Although I had to stand still and pant several times and I certainly couldn’t walk uphill and talk, at least the unaccustomed uphill exercise last week gave my lungs sufficient workout that I could play the clarinet con brio this morning – sight-reading as well, I hadn’t got around to practising – having hardly touched it for nearly two months.
This afternoon, mate with chainsaw arrived and first took down the apple boughs that were leaning on the roof of the outbuildings, then went to tackle the oak while I wheelbarrowed the logs round to the front porch. The tree having been dead for a while, we can use them this winter.
The next three hours were spent cutting, barrowing and stacking. Mate with chainsaw reckons the best part of two tons of wood are contained in that branch. He cut up the smaller boughs and I stacked them against a wall.
I will have to think of somewhere else to put the rest of the logs, once the big pieces have been split – see the rot in the last picture, you can see where the weakness lay – but the small ones can dry out over the next couple of years. We still have plenty of wood for now.

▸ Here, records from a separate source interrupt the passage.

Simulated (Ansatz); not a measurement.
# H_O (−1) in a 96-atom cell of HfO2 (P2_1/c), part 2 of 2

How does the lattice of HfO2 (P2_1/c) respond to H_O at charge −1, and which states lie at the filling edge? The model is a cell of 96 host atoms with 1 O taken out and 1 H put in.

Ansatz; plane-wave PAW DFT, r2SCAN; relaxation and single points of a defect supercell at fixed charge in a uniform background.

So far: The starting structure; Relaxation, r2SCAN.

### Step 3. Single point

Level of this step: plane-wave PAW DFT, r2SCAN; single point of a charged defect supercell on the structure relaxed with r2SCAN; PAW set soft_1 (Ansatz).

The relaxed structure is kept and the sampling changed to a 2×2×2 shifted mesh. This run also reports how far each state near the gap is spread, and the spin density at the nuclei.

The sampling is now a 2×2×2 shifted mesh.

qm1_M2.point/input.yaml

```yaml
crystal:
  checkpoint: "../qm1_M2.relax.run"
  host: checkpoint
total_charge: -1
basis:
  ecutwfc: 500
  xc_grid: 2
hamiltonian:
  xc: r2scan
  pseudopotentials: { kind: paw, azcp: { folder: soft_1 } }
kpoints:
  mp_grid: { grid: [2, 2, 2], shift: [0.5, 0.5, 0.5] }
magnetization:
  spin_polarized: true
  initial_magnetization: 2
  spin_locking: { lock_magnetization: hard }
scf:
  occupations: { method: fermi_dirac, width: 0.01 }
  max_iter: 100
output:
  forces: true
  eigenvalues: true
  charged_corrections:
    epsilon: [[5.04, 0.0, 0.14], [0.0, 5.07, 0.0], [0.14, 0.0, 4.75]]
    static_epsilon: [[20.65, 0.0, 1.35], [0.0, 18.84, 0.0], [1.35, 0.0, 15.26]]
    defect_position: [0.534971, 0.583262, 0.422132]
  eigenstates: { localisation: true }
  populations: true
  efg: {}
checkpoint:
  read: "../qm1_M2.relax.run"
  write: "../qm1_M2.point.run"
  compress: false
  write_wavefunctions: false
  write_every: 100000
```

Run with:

The obscure title of the post results from a discovery I made this afternoon, though apparently it’s well known to country folks: that is, cows love to eat oak leaves. I took a number of the end branches over the drive to them and learned a certain amount of Cow as I did so – I was returning with the empty barrow, having taken a load of logs, and Scarlet gave an excited little moo that certainly said “Look! She’s coming back!” I took them some more leaves and a few minutes later, still loading wood, a peremptory moo gave sharp instruction that those had been eaten and they were ready for more, and maybe I’d jump to it as they were waiting. I tried eating a leaf myself, but I have to admit that I can’t quite see the attraction. It didn’t seem that much more tasty than plain grass.